The indictment charges that Bryant traded on his powerful post as head of the Senate budget committee by looking out for the financial interests of UMDNJ in exchange for a no-show job. It accuses the senator of tripling his taxpayer-funded pension through the UMDNJ job and similar arrangements at the Rutgers-Camden Law School and Gloucester County Board of Social Services.
Bryant’s lawyer, Carl Poplar, has not returned repeated calls for comment.
Rugters hired Bryant in the fall of 2002 as a “distinguished adjunct professor of law and public affairs,” said Rutgers-Camden spokesman Michael Sepanic. Earlier that year, he helped pass legislation providing funding for an $11 million expansion of the Camden campus.
Bryant was supposed to help the law school recruit minority students and to lecture in law, political science and public administration.
He was paid $130,126 before his position was eliminated in 2006, though there is evidence that he did little work.
Only two professors who responded to the e-mail inquiry said Bryant lectured for them from 2004 to 2006. According to the professors, Bryant completed a total of six graduate-level lectures.

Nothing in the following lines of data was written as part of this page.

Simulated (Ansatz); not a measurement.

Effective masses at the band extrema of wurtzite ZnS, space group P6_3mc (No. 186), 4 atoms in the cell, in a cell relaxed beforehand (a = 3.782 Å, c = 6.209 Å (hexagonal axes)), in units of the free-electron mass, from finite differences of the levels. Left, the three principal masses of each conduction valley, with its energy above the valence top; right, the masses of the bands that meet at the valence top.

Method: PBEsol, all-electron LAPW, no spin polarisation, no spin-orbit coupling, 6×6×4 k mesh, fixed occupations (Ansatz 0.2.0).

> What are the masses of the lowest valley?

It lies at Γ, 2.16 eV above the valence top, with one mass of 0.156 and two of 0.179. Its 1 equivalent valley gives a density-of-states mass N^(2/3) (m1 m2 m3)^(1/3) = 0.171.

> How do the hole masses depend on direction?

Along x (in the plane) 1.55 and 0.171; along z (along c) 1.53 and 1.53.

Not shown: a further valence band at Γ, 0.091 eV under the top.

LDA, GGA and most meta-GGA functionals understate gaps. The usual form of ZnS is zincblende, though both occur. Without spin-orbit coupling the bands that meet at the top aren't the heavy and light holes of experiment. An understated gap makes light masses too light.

Two others said Bryant had come to their classes long before he was employed by the school. One remembered Bryant giving a lecture on welfare reform in 1990, but said the talk “wasn’t a particularly memorable performance, and I never invited him back.” Another said Bryant spoke free at a public policy colloquium sometime before 2002.
Most of the other professors who answered the associate provost’s e-mail claimed not to have known Bryant was employed by Rutgers-Camden or that he was available to guest-lecture until reading recent news accounts of the federal investigation.
“I heard he was being paid but was not doing any work because he had helped secure funding for Rutgers-Camden,” wrote one faculty member. “I heard this from several people at the law school.”
Several of the respondents said they had been interviewed by FBI agents, and a few scolded the school.
“I still haven’t heard anything official from the school,” one said.
“This is a terrible embarrassment to Rutgers,” another said.